“I could never eat shrimps with heads”



(photo from imageafter)

I learned recently that my friends aren’t really down with the idea of eating shrimp still attached with their heads. Well, I know it’s never fun to look into the eyes of a dead thing while you’re munching on it, but I felt I received an over-reaction at my comment that I don’t eating shrimp whole.


Yes, this is the girl whose favorite food as a child was fish eyes, but give me a chance here.

The problem is that everything is so processed where I live now that people can’t attach middle to beginning. I’m calling it disconnection to source.

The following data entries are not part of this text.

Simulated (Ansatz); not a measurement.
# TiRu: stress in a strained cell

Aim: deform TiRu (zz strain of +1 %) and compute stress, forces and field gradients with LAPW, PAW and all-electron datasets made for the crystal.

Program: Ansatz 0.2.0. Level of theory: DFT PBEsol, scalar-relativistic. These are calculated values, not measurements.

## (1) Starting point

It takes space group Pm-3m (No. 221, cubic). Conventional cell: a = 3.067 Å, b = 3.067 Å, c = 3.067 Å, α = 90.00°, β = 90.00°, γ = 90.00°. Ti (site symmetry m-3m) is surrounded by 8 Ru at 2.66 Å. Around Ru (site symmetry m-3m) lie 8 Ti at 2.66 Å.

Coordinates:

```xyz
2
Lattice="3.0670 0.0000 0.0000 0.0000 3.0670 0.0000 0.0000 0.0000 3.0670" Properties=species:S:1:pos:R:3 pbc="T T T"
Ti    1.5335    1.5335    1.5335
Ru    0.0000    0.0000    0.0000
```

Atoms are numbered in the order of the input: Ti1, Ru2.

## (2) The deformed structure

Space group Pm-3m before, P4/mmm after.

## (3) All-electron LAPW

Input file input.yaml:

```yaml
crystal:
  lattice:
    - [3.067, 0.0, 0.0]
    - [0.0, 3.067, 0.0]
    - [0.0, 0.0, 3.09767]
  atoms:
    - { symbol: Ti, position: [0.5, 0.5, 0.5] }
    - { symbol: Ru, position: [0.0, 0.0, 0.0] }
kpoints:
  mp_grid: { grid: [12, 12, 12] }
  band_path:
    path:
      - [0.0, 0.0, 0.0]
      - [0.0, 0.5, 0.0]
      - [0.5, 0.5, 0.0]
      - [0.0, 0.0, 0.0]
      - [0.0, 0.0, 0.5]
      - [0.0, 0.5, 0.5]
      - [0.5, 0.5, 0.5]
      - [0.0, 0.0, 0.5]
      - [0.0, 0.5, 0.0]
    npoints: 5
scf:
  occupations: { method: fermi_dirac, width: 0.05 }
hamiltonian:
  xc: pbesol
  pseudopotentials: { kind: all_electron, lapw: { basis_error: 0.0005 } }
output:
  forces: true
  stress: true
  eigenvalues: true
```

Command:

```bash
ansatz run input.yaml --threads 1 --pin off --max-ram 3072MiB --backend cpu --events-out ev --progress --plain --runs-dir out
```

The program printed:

I’m used to eating as in a lot of people sitting at a circular table participating in a very active event. If I may, I will use my grandfather as an example. The majority of what my grandfather eats on a daily basis involves an additional process before it’s gulped down. That means peeling, cracking – you name it – parts of the food to eat it.


I lived like that too at one point. I’m positive my one-year-old self was better at spitting out fish bones than I am now. But it was because I had a need to do it. Nothing was done for me.


We all know how the story goes here. Everything – everything – is de-boned, de-scaled, be-headed and de-gutted. So perhaps my issue with this disassociation to where things come from is just cultural. Is it?


For me, it’s not about the shrimp. It’s that we forget where things come from and we forget where things go. It’s like seeing only yellow-green instead of the entire spectrum. How many of us take food that’s handed to us and swallow it all at once, not cherishing it or thinking about how difficult and how long the process was of obtaining it in the first place. How many people are aware that half the foods they eat during spring are out of season?


When I was little, I was told that I couldn’t waste a single grain of rice on my dinner bowl, because rice farmers had spent all day every day toiling in the sun to produce it for me. Someone else had to suffer so I could have something precious.

Sure, much of what I eat now is grown by farmers using efficient machines, but for many places on the planet, my old philosophy still holds. Understanding the most vital ingredient for sustaining life still matters.


I still love my friends. They can hate eating shrimp with their attached heads. I’ll carry on eating my seaweed, octopus and eel.